As a whole, while this album is much less ambitious (less pretentious?) than the debut, it ends up being quite more enjoyable. The title-track and “Stick in Your Eyes” are probably some of the best prog ballads of… well, 1980… made by a German prog outfit. Not bad at all… unlike the corny “This Is My Love Song”. Some versions of this record have a bonus track, the German-sung “Die Mordebiene”, which is a decent composition, yet also another proggy ballad, but like the rest of the songs here, they showcase the most noticeable upgrade of Back on My Hill from Fading Beauty; the vocals of Jürgen Renfordt. A shame that he didn't stick with the band, as he seemed an appropriate fit. An accomplished frontman, he was capable of singing tenderly and also showing some power. The rest of the band performs ok, nothing too special, nor anything annoying or wanting. The production values are quite fine, nowadays providing an enjoyable nostalgic vintage sound. It does sounds more from the seventies than from the eighties, but I do not find anything wrong with it. It has flawless, balanced mix, all instruments clearly discernible.

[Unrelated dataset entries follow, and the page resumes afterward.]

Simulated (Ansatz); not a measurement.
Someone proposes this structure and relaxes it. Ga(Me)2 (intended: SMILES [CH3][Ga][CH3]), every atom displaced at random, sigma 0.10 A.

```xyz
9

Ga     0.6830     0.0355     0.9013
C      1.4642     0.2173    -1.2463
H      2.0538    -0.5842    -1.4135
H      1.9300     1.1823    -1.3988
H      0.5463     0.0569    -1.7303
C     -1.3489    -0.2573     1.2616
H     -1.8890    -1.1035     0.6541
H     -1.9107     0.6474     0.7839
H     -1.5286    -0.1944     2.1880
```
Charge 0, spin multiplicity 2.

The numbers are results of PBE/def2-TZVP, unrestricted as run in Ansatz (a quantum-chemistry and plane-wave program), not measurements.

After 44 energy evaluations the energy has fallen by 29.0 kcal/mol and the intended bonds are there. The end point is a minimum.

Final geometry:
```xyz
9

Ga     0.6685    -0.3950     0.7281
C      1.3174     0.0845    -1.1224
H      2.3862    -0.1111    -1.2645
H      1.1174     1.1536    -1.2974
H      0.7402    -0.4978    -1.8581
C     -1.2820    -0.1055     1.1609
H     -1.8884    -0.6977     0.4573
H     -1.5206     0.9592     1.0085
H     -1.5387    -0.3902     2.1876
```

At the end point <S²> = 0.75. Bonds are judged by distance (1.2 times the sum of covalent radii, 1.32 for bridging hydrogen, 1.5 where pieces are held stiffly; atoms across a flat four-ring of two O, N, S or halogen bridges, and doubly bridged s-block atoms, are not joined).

The evolution would continue with this band's sound, as Back on My Hill is their last album to feature 70s prog rock elements. They would completely leave them behind for following year's Rock Lion. Jürgen Renfordt would sadly depart to try out solo, and guitarist Heinz Mikus would inherit vocal duties. If one listens to this and then picks a random Risk record without knowing it is actually the same band (minus some band members), the connection would be difficult to imagine. Still, Faithful Breath undertook one of rock's most drastic transformations throughout their career, and that is what intrigues me the most about them. For the average metalhead there won't be anything to headbang to here, but the classic prog rock fan might find Faithful Breath's sophomore entertaining, if somewhat short and unspectacular.